No
one really asked for a sequel to Snow White and the Huntsman, but we got one
anyway. If anything, it gives Charlize Theron another chance to act vampy. Too bad her
appearances are limited to the beginning and end of the movie.
Like
300: Rise of an Empire, The
Huntsman: Winter’s War is part prequel
and part sequel. The overlong prologue
acts as an origin story of The Huntsman and the rest tells what happened after
Snow White vanquished the evil queen played by Theron. Emily Blunt plays Theron’s sister, who has
the power to freeze people who piss her off.
After having her heart broken, she rules over her icy kingdom and tells
her followers they can never love… or else she’ll freeze their ass. Chris Hemsworth once again plays The
Huntsman, who is a member of Blunt’s trusted guard. He tries to keep his relationship with his
childhood sweetheart (Jessica Chastain, who deserves better) a secret, but
predictably, Blunt finds out about it and drives the two apart. Years later, the untrusting lovers reunite to
bring down the queen (who is now questing to find her sister’s magic mirror)
once and for all.
The
Huntsman: Winter’s War is Universal’s
attempt to get some of that Frozen money.
It’s based on the same Hans Christian Anderson story, “The Ice Queen”

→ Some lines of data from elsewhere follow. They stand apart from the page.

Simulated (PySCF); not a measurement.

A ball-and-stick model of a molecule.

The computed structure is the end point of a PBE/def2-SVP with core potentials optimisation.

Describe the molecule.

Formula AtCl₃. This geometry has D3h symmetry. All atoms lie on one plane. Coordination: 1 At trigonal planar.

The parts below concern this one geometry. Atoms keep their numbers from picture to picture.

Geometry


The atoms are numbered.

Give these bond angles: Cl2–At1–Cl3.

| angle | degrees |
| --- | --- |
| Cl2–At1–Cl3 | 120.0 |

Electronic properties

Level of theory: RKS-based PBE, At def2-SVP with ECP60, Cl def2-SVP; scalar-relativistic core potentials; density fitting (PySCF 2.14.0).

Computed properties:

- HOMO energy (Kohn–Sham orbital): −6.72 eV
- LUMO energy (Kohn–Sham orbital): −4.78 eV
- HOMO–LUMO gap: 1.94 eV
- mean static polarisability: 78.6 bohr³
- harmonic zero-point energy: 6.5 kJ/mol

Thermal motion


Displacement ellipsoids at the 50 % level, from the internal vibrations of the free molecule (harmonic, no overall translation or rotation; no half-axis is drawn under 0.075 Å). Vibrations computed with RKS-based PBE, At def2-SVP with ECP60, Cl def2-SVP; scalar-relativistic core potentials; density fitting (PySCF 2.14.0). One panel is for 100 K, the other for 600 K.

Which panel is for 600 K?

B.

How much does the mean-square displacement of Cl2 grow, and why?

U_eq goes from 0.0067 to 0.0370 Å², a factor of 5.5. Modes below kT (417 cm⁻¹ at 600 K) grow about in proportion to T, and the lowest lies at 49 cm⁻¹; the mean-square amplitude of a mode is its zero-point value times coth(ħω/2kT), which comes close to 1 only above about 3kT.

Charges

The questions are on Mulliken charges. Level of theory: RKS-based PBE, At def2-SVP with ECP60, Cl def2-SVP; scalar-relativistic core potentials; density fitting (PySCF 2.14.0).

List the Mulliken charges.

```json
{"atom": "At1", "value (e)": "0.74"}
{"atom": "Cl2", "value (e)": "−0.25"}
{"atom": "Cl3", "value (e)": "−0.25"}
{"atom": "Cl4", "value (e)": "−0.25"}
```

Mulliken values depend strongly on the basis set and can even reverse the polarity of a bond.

and contains some similar imagery to Frozen (like Blunt’s ice castle). If the original felt like a fairy tale version
of Braveheart with its overstuffed battle sequences, this one seems like a
fairy tale X-Men with Blunt playing the Magneto-type villain who uses her
powers to right an unspeakable wrong.
I
like all the performers involved (including Liam Neeson as the narrator), but the
movie itself is a chore to sit through.
As with the first film, the cast is trapped in a jumbled narrative and
surrounded by chintzy special effects. Chastain
and Hemsworth seem aware they’re on a sinking ship and keep themselves amused
by outdoing each other with their hilariously overdone Scottish accents.
There
is one standout scene when Blunt deceives the two lovers and cleverly drives
them apart, along with a few fleeting moments of enjoyable stupidity (like
Blunt riding on the back of a domesticated polar bear). Everything else is thoroughly dull though. That includes the finale, which feels like
something out of a comic book movie with Blunt’s Iceman powers vs. Theron’s
half-assed Venom black goop.
Also,
how can The Huntsman: Winter’s War be about an evil queen who has killer
freezing powers that has a last-minute change of heart and saves the day in the
name of love and her final scene ISN’T a close-up of a single tear running down
her cheek and freezing? WTF? DO I HAVE TO THINK OF EVERYTHING, HOLLYWOOD?
AKA: The Huntsman and the Ice Queen.